“Tempora mutantur” (times change) – wrote Mogg, introducing himself recently on social media.
Indeed they do. Since then his newborn sixth child, Sixtus, has become an Instagram icon and Mogg himself, splendid in double-breasted suit and flashing obscure long words in a cut-glass accent, is running second to David Davis as favourite for next party leader.
He has been called “the MP for the 18th century”. It was a fatal error to mistake Cameron’s tieless informality and “call me Dave” for worldliness, equally foolish to mistake Mogg’s old-fashioned formality for the opposite.
By the time he was 12, Jacob Rees-Mogg was a seasoned investor in the share market, studying company reports and standing up and asking a difficult question at the annual general meeting of a major public company.
By the time he was 12, Jacob Rees-Mogg was a seasoned investor in the share market
At school he continued investing, a serious student of the markets. His father, William, who died aged 84 in 2012, seemed at least equally at odds with the modern life of his time.
Like Jacob, he was teased. Neither of them cared.
In the world of newspaper journalism, which is all about being up-to-date, William Rees-Mogg seemed on another planet but nobody doubted his cleverness.

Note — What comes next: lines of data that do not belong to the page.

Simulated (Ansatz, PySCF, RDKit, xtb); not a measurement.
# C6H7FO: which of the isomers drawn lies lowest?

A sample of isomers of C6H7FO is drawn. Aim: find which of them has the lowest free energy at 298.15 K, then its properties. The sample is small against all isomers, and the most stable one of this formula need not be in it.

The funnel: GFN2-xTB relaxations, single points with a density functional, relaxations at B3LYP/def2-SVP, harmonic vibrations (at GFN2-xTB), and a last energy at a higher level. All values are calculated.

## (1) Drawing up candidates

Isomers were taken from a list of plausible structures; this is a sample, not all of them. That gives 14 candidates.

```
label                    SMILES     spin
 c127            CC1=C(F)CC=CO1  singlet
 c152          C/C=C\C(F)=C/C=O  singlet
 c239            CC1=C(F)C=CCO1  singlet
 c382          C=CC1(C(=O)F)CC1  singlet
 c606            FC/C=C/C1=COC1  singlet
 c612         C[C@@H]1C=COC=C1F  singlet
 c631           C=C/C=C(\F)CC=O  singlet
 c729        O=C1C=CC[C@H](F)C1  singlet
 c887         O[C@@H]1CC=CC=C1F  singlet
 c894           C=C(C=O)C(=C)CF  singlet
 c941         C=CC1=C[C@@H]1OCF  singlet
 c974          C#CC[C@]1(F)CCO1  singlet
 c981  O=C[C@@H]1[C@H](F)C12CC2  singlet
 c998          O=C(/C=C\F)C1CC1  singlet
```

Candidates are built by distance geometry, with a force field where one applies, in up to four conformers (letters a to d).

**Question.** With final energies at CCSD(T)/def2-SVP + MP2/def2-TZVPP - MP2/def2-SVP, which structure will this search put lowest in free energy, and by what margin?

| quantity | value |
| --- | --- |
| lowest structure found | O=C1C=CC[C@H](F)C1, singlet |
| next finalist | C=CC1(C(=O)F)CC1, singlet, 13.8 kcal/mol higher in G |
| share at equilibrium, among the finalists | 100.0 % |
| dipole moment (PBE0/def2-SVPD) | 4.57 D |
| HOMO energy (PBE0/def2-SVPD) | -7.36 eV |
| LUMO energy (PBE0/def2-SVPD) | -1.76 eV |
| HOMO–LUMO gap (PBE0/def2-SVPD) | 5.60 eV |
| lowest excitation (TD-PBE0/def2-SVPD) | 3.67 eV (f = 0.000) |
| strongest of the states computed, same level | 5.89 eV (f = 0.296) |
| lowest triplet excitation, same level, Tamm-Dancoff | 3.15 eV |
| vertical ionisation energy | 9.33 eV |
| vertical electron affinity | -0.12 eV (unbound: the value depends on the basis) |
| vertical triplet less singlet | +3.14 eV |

He was a leading financial journalist and he became editor of The Times where, for the most part, he behaved like a gentleman from a long-previous era.
So it caused great amazement when, on July 1, 1967, he wrote the editorial headlined “Who breaks a butterfly on a wheel?” fiercely attacking the injustice of the jail terms imposed on Mick Jagger and Keith Richards for drugs.
In other ways he was not so switched-on. In the early 1960s when he was working on the Sunday Times, his young assistant Hunter Davies pointed out to William something that was blindingly obvious – his secretary Gillian was in love with him.
William hadn’t clocked that but he heeded Davies’s advice to take her to lunch and quite soon they were married. They had five children. Jacob is the fourth.
Though Jacob may seem eccentric and comfortably out of kilter with those around him, his father was more so.
As a columnist writing about politics and world affairs, he was often unapologetically bonkers.
Writing about the plane that exploded over Lockerbie in 1988, he may have been the only person on earth who put the disaster down to metal fatigue.
I was editing the political comment pages of The Independent newspaper in November 1990 when Mrs Thatcher’s leadership of the Conservative Party was challenged.
Several commentators were busy typing their verdicts into their computers.
William, who had no truck with such modern devices, was dictating his copy to a secretary who had stayed late for this special task.
Though Thatcher had narrowly won the first ballot, everyone could see that her goose was cooked and that she was about to be ousted. William wrote, “Thatcher has won… the victory was clearly a decisive one.”
He was alone in this view but the piece went into the first edition of the paper. We pointed out to him that he was obviously wrong and explained why.
“Would you like to rewrite for the next edition?” we asked, as forcibly as was appropriate to such a grandee.
No he would not, he said politely. Such self-confident eccentricity was evident from an early age. In his memoir about his own public school days at Charterhouse the novelist Simon Raven conjures up his contemporary William, a scholarly type and a genius at getting out of all manner of unattractive duties (such as doing time in the cadet corps). William did not play cricket but he was extremely knowledgeable about the game and valued as an umpire.
He volunteered to stand in a house match involving a team of a master who had upset him by failing him in a Greek test.
He gave one boy out LBW for a ball that hit him on the shoulder, another run out when Mogg himself had impeded him, yet another out caught by the wicket-keeper when he was certainly dropped.
And so it went on until the Greek master’s team had lost. “An extraordinary run of misfortune, Sir,” said William.
Father and son, both with a strong and historic vision of England, have a staunch aversion to the EU.
In 1993 William brought a (failed) legal case challenging the government’s policy over the Maastricht agreement.
Now Jacob is a leading Brexit enthusiast though not a tub-thumper (Jacob is not the sort who thumps a tub).
Strategy or the demands of his six-week sixth son, or both, have meant Jacob has been very much around this August, a good place to be if you want to fill the gap an absent parliament leaves.
Yesterday he was on the Today programme talking about pronunciation, nary (18th century for never) putting a syllable wrong.